Will Woodruff Get 1st Back-To-Back Opening Day Brewers Start Since ’14?
With the conclusion of the Super Bowl, baseball season is so close you can almost hear the crack of the bat and pop of the mitt. Pitchers and catchers report to camp in about a week’s time, so I decided to look back and find the last time the Brewers fielded the same starting pitcher on Opening Day two years in a row.
The result….well it speaks for itself.
I had to go all the way back to Monday, March 31, 2014. Lyle Overbay and Aramis Ramirez were the corner infielders. Khris “Krush” Davis was manning left field with the Energizer bunny himself, Carlos Gomez, in center. The reliable Jonathon Lucroy was behind the plate with Jean Segura and Scooter Gennett up the middle.
Current free agent Ryan Braun started in right field and it was former Brewer right-hander Yovani Gallardo on the bump. It would be Gallardo’s last Opening Day start with the club and start a trend that has yet to be broken.
That start would be the last time in a while that the Brewers had the same Opening Day starter as the previous season.
Prior to Gallardo’s arrival in Milwaukee, the Brewers had Ben Sheets take the mound on Opening Day in all but one season from 2002-2008. Sheets was a workhorse in the 2000s logging almost 1,500 innings pitched in a Brewers jersey.
Eventually, it was Gallardo who would be the ace for the first half of 2010s, starting on Opening Day in five consecutive seasons. After that, though, the latter half of the 2010s ended up being unkind to Milwaukee Opening Day starters in terms of longevity.
Prior to Game 1 of the 2020 season, the last handful of Opening Day starters were as follows: Kyle Lohse, Wily Peralta, Junior Guerra, Chase Anderson and Jhoulys Chacin. No disrespect to any of those guys because you need to have some good stuff to even be considered as a day one starter in the MLB, but they didn’t have “ace stuff”.
Those five pitchers went a combined 25-46 in their respective seasons as Opening Day starters for the Milwaukee Brewers. Chase Anderson was the only one out of that list to have a winning season as the ace back in 2018 where he went 9-8.
Enter Brandon Woodruff. That same season that Anderson went 9-8 was the season that Woodruff broke on to the scene with the Crew. He went 3-0 with a 3.61 ERA in a mostly relief role where he pitched just a tad over 42 innings.
He wasn’t quite yet ready to pitch on Opening Day, but that season was the beginning of Brandon Woodruff working his way toward that honor.
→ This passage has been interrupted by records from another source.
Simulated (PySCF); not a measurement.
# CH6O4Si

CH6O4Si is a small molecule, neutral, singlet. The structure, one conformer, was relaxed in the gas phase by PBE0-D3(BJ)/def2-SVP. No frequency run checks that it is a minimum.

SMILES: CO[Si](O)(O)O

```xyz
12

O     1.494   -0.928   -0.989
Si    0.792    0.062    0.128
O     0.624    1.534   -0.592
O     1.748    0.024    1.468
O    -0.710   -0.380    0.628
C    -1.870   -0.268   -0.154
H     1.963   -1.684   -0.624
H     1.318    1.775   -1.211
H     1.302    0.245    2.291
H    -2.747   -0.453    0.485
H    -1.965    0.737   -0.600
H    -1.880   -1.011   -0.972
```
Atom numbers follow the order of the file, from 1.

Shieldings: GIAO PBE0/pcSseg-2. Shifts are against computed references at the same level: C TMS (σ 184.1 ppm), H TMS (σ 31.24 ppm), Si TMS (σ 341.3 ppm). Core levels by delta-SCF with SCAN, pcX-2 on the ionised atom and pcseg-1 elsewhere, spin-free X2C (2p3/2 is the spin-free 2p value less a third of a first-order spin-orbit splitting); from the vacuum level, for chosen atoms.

He did start four games that season and the Brewers coaching staff had seen enough – he was ready to take on a starter role going forward. He did just that in 2019 appearing and starting in 22 games, going 11-3 with a 3.62 ERA, 143 strikeouts and an All-Star Game nomination to his name.
Last season, Woodruff was tasked with opening up the 2020 Brewers campaign against the Cubs as the team’s Opening Day starter. That day, he gave up four hits and two earned runs in five innings pitched. He had a bit of a command problem throwing 32 balls in 85 total pitches but by no means pitched a poor outing.
That game would be a bit of a microcosm for many of the games he would pitch for the Brewers last season: he would get little run support, exactly zero runs in this case, and get saddled by an unfortunate loss. The trend resulted in an undeserved 3-5 record last year.
Now last year may not have been the season he was hoping for in terms of production on the surface but if you look deeper into his statistics, you’ll see it wasn’t a poor season by any means.
Woodruff posted the lowest earned run average of his career in 2020 at 3.05. But in the games that the Brewers lost when Woodruff was the starter, Milwaukee bats scored an abysmal average of 1.7 runs per game, hence the poor record. With that in mind, Woodruff deserves a second chance to get his first Opening Day victory this season if given the nod by his skipper.
Now it’s purely speculation as of right now that Brandon Woodruff will be the Day 1 starter for Craig Counsell as there has been no announcement on the matter. And given the fact that Corbin Burnes had a breakout 2020 season, there has to be a conversation on that front as well. There is far too much time between now and April 1st, but the reality of having two potential aces is a good problem to have.
Pitching wins games in this league and you can never have too many quality arms. Hopefully the curse of consecutive Opening Day starters can be a thing of the past soon as the Brewers look to have one of the best 1-2 starter punches in the MLB, with Woodruff in the lead as Milwaukee kicks off the 2021 season.